Keep to the high roadAug 9, 2017 By Steven R. Peck, Publisher
'Fire and fury' threats on North Korea don't make Kim Jong Un look crazy, they make him look right
Immediately after Donald Trump threatened Tuesday to unleash "fire and fury like the world has never seen" if North Korea keeps up its threatening tone on the United States, there was unanimous agreement on something: No U.S. president had ever before used such language in such a context.
It is dangerous talk, delivered from a drastically different place on the world stage from our typical spot. North Korea is a small, unstable, belligerent nation trying to walk with the big boys. It wants to be noticed, to be feared, to be seen as legitimate in a world which has had a hard time doing that, and it sees joining the nuclear weapons club as the way to achieve this supposed legitimacy. Short of that (so far), it engages in an unending parade of threatening rhetoric, threatening imagery and threatening announcements about its military ambitions and capabilities.
As of Tuesday, apparently, those capabilities moved closer to full nuclear missile operations than had been believed possible.
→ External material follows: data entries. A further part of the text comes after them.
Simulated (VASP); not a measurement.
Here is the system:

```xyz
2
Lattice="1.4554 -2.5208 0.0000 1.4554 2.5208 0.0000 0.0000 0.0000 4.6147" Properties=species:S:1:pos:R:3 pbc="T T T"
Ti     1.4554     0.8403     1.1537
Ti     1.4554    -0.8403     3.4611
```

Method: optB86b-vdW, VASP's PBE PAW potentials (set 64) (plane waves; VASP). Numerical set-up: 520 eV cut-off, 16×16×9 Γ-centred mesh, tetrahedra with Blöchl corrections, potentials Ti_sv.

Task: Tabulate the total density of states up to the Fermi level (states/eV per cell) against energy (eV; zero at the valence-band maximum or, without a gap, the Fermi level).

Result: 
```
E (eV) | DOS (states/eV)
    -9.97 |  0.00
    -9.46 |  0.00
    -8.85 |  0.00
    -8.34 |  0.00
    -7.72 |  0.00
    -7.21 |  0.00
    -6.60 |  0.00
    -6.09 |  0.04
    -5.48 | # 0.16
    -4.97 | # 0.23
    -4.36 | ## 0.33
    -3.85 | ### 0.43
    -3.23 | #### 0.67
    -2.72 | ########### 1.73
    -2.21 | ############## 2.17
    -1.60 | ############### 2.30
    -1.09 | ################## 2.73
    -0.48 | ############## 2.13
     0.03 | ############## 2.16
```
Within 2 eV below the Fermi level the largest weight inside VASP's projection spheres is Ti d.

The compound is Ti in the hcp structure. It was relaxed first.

The United States, on the other hand, is the greatest world power. It strides the globe with legitimacies and capabilities unmatched and unchallenged. Such has been the case for decades. Militarily, it knows no equal, including possession of a fearsome and highly developed nuclear arsenal capable of total destruction - not just of a seaport or a city, but of civilization.
The world must hope the dissimilarities don't end there. Because Tuesday, when the president used a luncheon convened to discuss the opioid abuse problem as the chance to lurch into his rehearsed statement threatening to destroy North Korea (and then repeat it, awkwardly, moments later), he sounded rather like North Korea's dictator, Kim Jong Un. The blurted speech. The harsh tone. The apocalyptic language. The boastful threat. Read a printed transcript with the names and nations blacked out, and you might well think it was Kim Jong Un talking.
The United States is long past the point of having to remind North Korea how mighty we are. Everyone knows that, including Kim Jong Un. We could turn North Korea into a junkyard in about half an hour. The president was stating the incredibly obvious.
Through history, our nation's posture in global affairs has been being the grown-up. We use measured tones. We tend to speak in terms of strong policy and clear strategy, not coarse insult and wild threat.
Hours after the president vowed "fire and fury" if North Korea "made any more threats," North Korea made more threats. Kim Jong Un said his nation was mapping out an attack plan for Guam, the U.S. territory in the South Pacific where about 6,000 U.S military personnel and another 155,000 civilians live. All of them are American citizens.
So, what now?
The problem with instantly escalating the rhetoric of a conflict while TV cameras are rolling, as the president did Tuesday, is that it walks us right to the edge of war with no way to back off without looking confused, disorganized and inept. Those words could be used to characterize much of the new presidency so far, but this episode raises the stakes - sharply and unnecessarily.
Part of our nation's advantage over North Korea and other rogues is that we tend to leave the incendiary rhetoric to them. North Korea has railed for years that the United States is an imperialistic, militaristic bully that really wants to go to war with North Korea. Kim Jong Un pumps up this talk in order to help keep his people fearful and compliant, and to demonstrate that he is a strong leader.
Trump's public remarks play right into that. Instead of cultivating Kim's well-deserved image as a half-crazy tyrant with weird hair and weirder ideas, we have done him a favor. We have made him look right.
In the parlance of a football game, North Korea now has bulletin-board material for the locker room. "See?" he will say. "It is just as I have said. Evil America wants to destroy us. The president said it. So, 10 million of you loyal subjects will have to continue to live in wretched, hungry poverty so I can make more nuclear missiles."
Cooler heads - and, apparently, there still are a least a couple of them in the new administration - are predicting that this will end up being judged as a mistake, not a catastrophe. Please, please, could it also be a learning moment as well? We have an indispensable role to play in world leadership, and it's best when we play it on a much higher road.